Prior to the American entry into World War 2 (1939-1945), the United States Navy (USN) looked to fulfill a maritime patrol aircraft requirement centered around a flying boat design. Consolidated Aircraft responded with their XP4Y "Corregidor" which recorded its first-flight on May 5th, 1939. Due to wartime demands, and despite a hundreds-strong production order being signed, the design was cancelled with just the sole flying prototype completed.
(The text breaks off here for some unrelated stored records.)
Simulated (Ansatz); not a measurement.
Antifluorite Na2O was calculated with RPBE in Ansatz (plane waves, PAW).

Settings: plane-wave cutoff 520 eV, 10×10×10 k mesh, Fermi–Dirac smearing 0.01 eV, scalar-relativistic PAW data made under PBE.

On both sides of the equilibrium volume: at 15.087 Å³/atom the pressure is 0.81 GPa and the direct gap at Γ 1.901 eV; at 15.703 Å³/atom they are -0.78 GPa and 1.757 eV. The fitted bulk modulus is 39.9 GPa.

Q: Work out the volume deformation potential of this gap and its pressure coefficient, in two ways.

Consolidated developed the XP4Y under the in-house "Model 31" designator and work began in 1938. As a sleek, all-modern / all-metal, aerodynamically-refined design, the aircraft incorporated a high-mounted wing mainplane assembly atop its fuselage for inherently good lifting qualities and to keep the engines far from ocean spray. Each mainplane carried a single, nacelled engine unit at its leading edge as well as retractable floats for waterborne balancing. The nose section was stepped to provide good views out over the nose for the pilots (seated side-by-side) and the lower fuselage section was designed with a boat-like hull for waterborne landings and takeoffs. The tail unit comprised a shared horizontal plane straddled by vertical tailplanes.
Two of its features - the twin rudder tail and the high-wing mainplanes -would later be used in Consolidated's classic World War 2 heavy bomber, the B-24 "Liberator", detailed elsewhere on this site.
As designed, the aircraft had a running length of 74 feet with a wingspan reaching 110 feet and an overall height of 25.1 feet. Weight reached 48,000lb gross. Proposed power was from 2 x Wright R-3350-8 "Cyclone 18" series air-cooled radials with each unit outputting 2,300 horsepower. Performance specs included a maximum speed of nearly 250 miles per hour with cruising done closer to 135mph. Range was out to 3,300 miles and its service ceiling reached 21,400 feet. Rate-of-climb was 1,230 feet-per-minute.
Proposed armament centered on a turreted, bow-mounted 37mm autocannon. A dorsal and tail turret position were each to receive 2 x 0.50 caliber Browning M2 heavy machine guns and the aircraft would have carried the typical USN drop bombs and depth charges of the day for attack.
Beyond its military value, the Model 31 was also being developed for possible civilian marketplace operation. In this guise, the aircraft would have been modified to carry over fifty passengers in comfort - this was, after all, the Golden Age of the long-range flying boat for passenger air travel.
The first-flight of the Model 31 in May of 1939 showcased a well-performing, well-handling aircraft for its class. USN authorities liked what they saw and committed to the type as the "XP4Y-1" while it continued to undergo development into 1940. A production contract for 200 of the type was then signed and these would be built at an all-new Consolidated plant being constructed in New Orleans, Louisiana.
However, the American entry into World War 2 in December of 1941 - as well as the Wright engines, wartime materials and manpower needing to be committed elsewhere - meant that there lay little interest in continuing the XP4Y-1 program. As such, events led to its cancellation and Consolidated began manufacture of its famous PBY "Catalina" flying boat line (detailed elsewhere on this site) at the very factory that was to make the XP4Y - leaving the "Corregidor" as nothing more than a footnote in American military aviation history.